Thursday, October 10, 2024

More plane buildage

My kit-building for display has continued to proceed slowly and I've recently completed another two 1/72nd scale jets.

First up is this British Aerospace Hawk in Red Arrows colours by Revell.


This kit is a bit of pig. As well as the instructions being a bit vague in places, following them as written will lead to you gluing on half a dozen parts that make it impossible to then apply the decals!

At one stage I nearly binned it but in the end I decided to get it sufficiently finished to go into the display cabinet at least until I manage to build a better one. I may go for the Airfix version but not until I've had a chance to recover from this one!

Next we have the Armstrong Whitworth Seahawk from Airfix.


This mould dates back to 1959. I've wanted to build one for years, ever since I obtained an ex-lending-library copy of Airfix Magazine Guide 16 - Modelling Jet Fighters

The original plan was to improve the kit as per the guide and build it as an Airwork Services Limited target tug; it would look so cool in all black! In the end, however, I couldn't source the necessary markings so I decided to build it as a West Germany Marine Mk101.

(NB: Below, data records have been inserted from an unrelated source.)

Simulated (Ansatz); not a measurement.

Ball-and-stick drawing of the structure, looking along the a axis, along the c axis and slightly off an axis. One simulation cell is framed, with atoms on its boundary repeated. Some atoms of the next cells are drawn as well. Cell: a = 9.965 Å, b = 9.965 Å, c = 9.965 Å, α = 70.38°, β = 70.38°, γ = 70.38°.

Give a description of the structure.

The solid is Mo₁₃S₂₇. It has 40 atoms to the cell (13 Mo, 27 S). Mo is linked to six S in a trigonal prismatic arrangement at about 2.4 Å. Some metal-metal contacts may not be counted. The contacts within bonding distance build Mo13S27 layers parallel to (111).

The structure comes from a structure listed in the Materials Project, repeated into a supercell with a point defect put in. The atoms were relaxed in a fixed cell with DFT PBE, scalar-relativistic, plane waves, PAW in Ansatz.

The improvements involved replacing the over-thick undercarriage doors and underwing pylons (the latter requiring moving too), drilling out the cannon ports, adding cartridge ejection chutes, and adding the aerial and radar fairing to the rear fuselage. I also added some scratch-built cockpit detail but you can't see it through the canopy.


The Seahawk was much more enjoyable than the Hawk. If I found another one going cheap I'd certainly buy it with a view to making a Fleet Air Arm example.


1 comment:

Steve J. said...

Well worth the effort on the Revell kit there! I remember that Airfix used to deliberately include some misleading instructions for their kits to make kids think for themselves when assembling them. Nice work on the other kit too:).